"Seegrid will be due for a migration to confluence on the 1st of August. Any update on or after the 1st of August will NOT be migrated"

GML Identifiers Discussion board

Related pages

Contents

URN vs. URL email discussion track

This part reports some discussion that took place via email and relates to the use of http-URIs (aka URL) versus URN. The discussion was first centred on identifier for concepts in Ontologies.

Friday 20/11/2009

Another 'heads-up' - under pressure from various quarters, both INSPIRE and OGC are likely to switch from URNs to http-URIs (formerly known as URLs, and commonly referred to as just URIs by the semantics web mafia) for persistent identifiers.

The arguments pro and con are legion, but the battle is largely over.

The key thing to realise is that, even though moving to http URIs removes the resolver problem, it does not remove the governance issue. In fact it pushes back on the identifier-creator an implicit requirement to maintain a http service at the address use for as long as the identifier is expected to be valid. In the case of system specifications (schemas, feature-types, classifiers) this is effectively 'in perpetuity'.

So make sure that the identifier that you choose cannot be hi-jacked, and if you can't insulate yourself from the whims of some higher power (e.g. a government department - e.g. by choosing a domain name that does not depend on this years departmental acronym) that you get a rock-solid agreement from them that you can keep the domain alive forever.

SimonCox

Thanks for the heads up Simon. I too have felt the attraction of http as a quick fix for this problem...

how much retooling of our existing URN's is necessary--can we just keep them and add an http:something.appropriate.xxx/ prefix?

Maybe CGI can set up a registry for identifiers. Can we make it permanent enough....? Is anyone exploring modifying DNS software for this kind of function?

SteveRichards

Saturday 21/11/2009

  • 1. strip urn:cgi:
  • 2. replace with http://xxx.yyy.zzz/
  • [3. cast to lower-case]
  • 4. substitute : with /

SimonCox

Monday 23/11/2009

For a mapping table: urn owl:sameAs url. For software: its essentially just Apache configuration.

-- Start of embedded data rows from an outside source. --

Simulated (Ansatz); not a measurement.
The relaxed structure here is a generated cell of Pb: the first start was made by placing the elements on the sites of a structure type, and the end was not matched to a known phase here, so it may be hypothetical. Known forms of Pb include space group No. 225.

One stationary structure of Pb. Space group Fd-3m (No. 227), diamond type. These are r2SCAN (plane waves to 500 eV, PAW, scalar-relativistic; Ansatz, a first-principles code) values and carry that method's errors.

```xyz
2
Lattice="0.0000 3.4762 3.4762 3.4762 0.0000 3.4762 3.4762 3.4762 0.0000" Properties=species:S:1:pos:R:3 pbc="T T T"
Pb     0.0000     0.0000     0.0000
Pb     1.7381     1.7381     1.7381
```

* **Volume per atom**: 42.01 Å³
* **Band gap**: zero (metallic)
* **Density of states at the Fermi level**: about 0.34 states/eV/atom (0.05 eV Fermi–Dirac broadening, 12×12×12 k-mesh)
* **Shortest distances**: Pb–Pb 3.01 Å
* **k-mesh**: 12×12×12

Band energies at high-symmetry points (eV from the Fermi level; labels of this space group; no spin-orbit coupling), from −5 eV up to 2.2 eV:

Key point is para 3 sentence 1:

though moving to http URIs removes the resolver problem, it does not remove the governance issue.

SimonCox

Simon, thanks for the INSPIRE/OGC updates and your recommendations.

in case we want to generate mapping tables for the RDF/SKOS files we already generated I think we should use: urn skos:exactMatch URL, instead of owl:sameAs. Otherwise, for ontologies that are not 'in use' yet (should be fine for the AuScope and GeoSciML ones), it seems pretty easy to replace the urn by urls in the main file.

GuillaumeDuclaux

The semantics are different: skos:exactMatch says 'these two concepts defined in different vocabularies are describing the same thing" owl:sameAs says 'these two URIs identify the same resource'.

For a mapping table, we want the second, I think.

There was a big thread on the SKOS mailing list recently, buried within which I extracted these nuggets.

I agree that it makes some sense to just replace the URIs in the triples, but you may want to add the owl:sameAs statements for traceability, particularly if any of the URN sets are already in use.

SimonCox

Tuesday 24/11/2009

Simon, Care to post your comments to the GeoSciML mailing list? I'm assuming the INSPIRE/OGC change to http-URIs will require GeoSciML to be modified, and probably invalidates all of Eric's work. Personally I'd rather see the use of URNs to identify the name of the object/feature and URLs to identify the location of the object/feature.

But the change is consistent with the Australian NCRIS use of 'handles'.

BruceSimons

Hi Gilly, I don't believe we can change until the GeoSciML community agrees to do so. At this stage this is the first I've heard that the OGC are moving this way. Eric currently has a discussion document debating URN vs URL that he has circulated to some of the GeoSciML team, so we (AuScope) have to wait for the GeoSciML Technical Task Group to make the decision.

My previous email to Simon was an attempt to get this raised to that level. Unfortunately this has all been happening on a variety of email threads instead of being discussed on TWiki.

BruceSimons

I took care of listing pros and cons, especially regarding URN vs URL debate. So more argument won't invalidate all my work if issues can be resolved.

I raised a couple of concerns regarding using URL for identity because it binds the resolution mechanism to the indentity of the vocabulary in cases where the location of the vocabulary is not the main concern.

> In fact it pushes back on the identifier-creator an implicit requirement to
maintain a http service at the address use for as long as the identifier is expected to be valid.

oh.. there's more into it..URL do not have rigid syntax.

Anyway, I was not part of the debate, maybe I'm just missing convincing arguments.

EricBoisvert

Hi Gilly (and Simon - this is for your info/edification)

I'm setting up the development EarthResourceML service using http-URIs as I promised (threatened?) this morning. It has been easy to set up the URIs for the GSV features (technically) but ...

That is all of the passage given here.